By Melanie Lago, Grade Level Director for Kindergarten and First Grade
We have such a brief opportunity to pass on to our children our love for this Earth, and to tell our stories. These are the moments when the world is made whole. In my children’s memories, the adventures we’ve had together in nature will always exist.
― Richard Louv, Last Child in the Woods: Saving Our Children from Nature-Deficit Disorder
Many of my happiest childhood memories take place in nature. The climbing tree in my backyard was my special place, and I would scale its branches and gaze over the small neighboring forest pretending it was my kingdom. The summer I turned eleven marked a new outdoor adventure when my mom took a summer research position on an island in Maine. I still vividly remember seeing and smelling the ocean for the first time. Dipping my fingers into the cool water of a tidal pool, I swirled the water around, and watched fascinated as the barnacles unfurled their tiny feathery legs and snatched up microscopic pieces of food. I spent many delightful summers in Maine, gazing at tidal pools, hiking up mountains, and exploring the forest outside our cabin. While I didn’t realize it at the time, the hours I spent in nature were not only enjoyable but helped me develop resilience, perseverance, patience, and the importance of finding joy in small discoveries.
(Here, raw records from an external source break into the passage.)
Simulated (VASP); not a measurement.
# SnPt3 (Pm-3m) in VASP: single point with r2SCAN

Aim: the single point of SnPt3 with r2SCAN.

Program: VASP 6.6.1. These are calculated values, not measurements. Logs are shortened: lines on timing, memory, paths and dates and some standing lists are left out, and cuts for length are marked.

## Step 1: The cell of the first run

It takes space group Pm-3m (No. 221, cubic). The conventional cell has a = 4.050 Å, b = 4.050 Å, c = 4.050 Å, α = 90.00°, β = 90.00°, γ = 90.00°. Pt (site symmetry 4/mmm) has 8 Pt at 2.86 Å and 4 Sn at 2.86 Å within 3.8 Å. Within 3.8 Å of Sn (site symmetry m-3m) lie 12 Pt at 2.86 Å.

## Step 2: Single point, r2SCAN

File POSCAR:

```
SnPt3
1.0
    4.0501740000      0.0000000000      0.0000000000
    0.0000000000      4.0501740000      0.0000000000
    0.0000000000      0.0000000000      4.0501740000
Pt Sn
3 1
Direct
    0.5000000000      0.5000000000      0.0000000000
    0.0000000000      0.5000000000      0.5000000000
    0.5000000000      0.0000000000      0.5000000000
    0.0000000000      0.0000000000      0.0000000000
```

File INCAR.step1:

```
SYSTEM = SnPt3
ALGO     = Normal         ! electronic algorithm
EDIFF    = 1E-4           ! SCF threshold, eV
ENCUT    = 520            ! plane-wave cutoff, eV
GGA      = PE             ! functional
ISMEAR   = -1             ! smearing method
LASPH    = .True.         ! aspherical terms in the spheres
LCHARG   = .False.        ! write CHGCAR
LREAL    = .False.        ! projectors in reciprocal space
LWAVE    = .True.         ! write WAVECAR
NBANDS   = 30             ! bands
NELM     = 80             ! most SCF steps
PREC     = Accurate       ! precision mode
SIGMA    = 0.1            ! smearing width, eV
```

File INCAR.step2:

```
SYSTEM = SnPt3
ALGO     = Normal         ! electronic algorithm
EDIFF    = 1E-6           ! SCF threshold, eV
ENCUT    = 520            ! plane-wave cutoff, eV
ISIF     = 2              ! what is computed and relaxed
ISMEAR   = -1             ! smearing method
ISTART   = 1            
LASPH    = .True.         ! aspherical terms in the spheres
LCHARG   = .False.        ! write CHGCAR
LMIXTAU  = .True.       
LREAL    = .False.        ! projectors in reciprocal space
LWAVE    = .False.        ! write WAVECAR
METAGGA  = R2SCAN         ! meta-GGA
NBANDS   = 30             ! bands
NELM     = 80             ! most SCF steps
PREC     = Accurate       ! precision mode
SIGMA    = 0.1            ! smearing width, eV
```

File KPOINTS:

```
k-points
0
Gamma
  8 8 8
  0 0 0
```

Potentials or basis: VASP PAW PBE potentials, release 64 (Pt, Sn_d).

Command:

When my son Ethan was born, I knew that I wanted to pass along my love of nature to him. It didn’t come as easily as I thought. There was the stroller that I had carefully selected for its ‘off-road’ capabilities (I had visions of taking long leisurely walks on maternity leave), that was never put to much use as Ethan screamed whenever we strapped him in. Then there was the time when Ethan started crawling and we took him outside for a picnic and he refused to venture off the blanket onto the grass, recoiling if his hand so much as brushed against a blade. When he turned three, I had the great idea of walking over to the frog pond near our home in the middle of a rainstorm. While peering into the pond, Ethan slipped on the rocks and fell in headfirst! As I pulled him out, Ethan exclaimed “The frogs are going to eat me!” and I carried a sopping wet, inconsolable child all the way home.
Alongside those blunders, however, we have enjoyed many nature adventures as well. We took Ethan on his first hike when he was two months old, and this summer, at age four, he summited four mountains all on his own! Two summers ago, I taught him how to carefully hold a snail in his hands and hum, mimicking the noise of crashing waves, to lure the snail to peek its head out of the shell. (We spent several happy minutes singing to our snails!) On frequent walks around our neighborhood, Ethan loves looking for fungus, jumping in puddles, and catching fireflies. He now happily rolls in the grass – and the frog pond misadventure has become a family legend!
One of the things I love most about living in Washington, D.C. is the nature that is found right in our backyard. Just a few steps from Beauvoir I have spotted pileated woodpeckers, bald eagles, red-tailed hawks, flying squirrels, deer, and foxes. I began my teaching career as a counselor at a nature camp where we spent all day outside and when I was exploring teaching opportunities, I knew I wanted to teach in a place where spending time outdoors is valued and nurtured, which led me to Beauvoir. Over the last several years I have enjoyed sharing my love of the outdoors with our students. The Olmsted Woods and Bishop’s Garden provide a wonderful outdoor classroom. Whether I am taking students on a listening walk, turning over rotting logs and catching salamanders, or observing the bees pollinating, the time my students and I have spent outdoors has been rewarding. Research also shows that spending time in nature is important in developing our children’s social-emotional, physical, and cognitive competencies.
Try some of the following ideas to enjoy your own nature adventures:
- Take a Peek in the Beauvoir Courtyard: Our courtyard has many fascinating creatures, including an elusive box turtle who you may be lucky enough to spot, goldfish swimming in the pond, squirming worms, and butterflies and hummingbirds.
- Visit the Olmsted Woods: Located on the Cathedral Grounds, Olmsted Woods is a five-acre oak and beech forest. Spend some quiet time listening to the birds in the Contemplation Circle or meandering the stone pathway. There are even guided bird walks some weekend mornings.
- Spend Time in the Bishop’s Garde: another natural treasure on the Close is the Bishop’s Garden. Children love gazing in the pond, playing ‘I spy’ in the midst of the colorful flowers, and frolicking on the grass lawn.
- Take a Ramble in Your Own Neighborhood: Nature abounds when you spend some time observing. What can you find outside your doors? You can consult nature guidebooks to figure out what you are finding. One fun idea is to take photographs of interesting finds and create your own guidebook. Have fun jumping in puddles, rolling in autumn leaves, and getting muddy!
- Take a Hike: You don’t have to travel far from home to find amazing hiking trails. Some personal favorites include the Tregaron Conservancy (site of the frog pond incident), Rock Creek, Theodore Roosevelt Island, and just a bit further afield…Shenandoah National Park.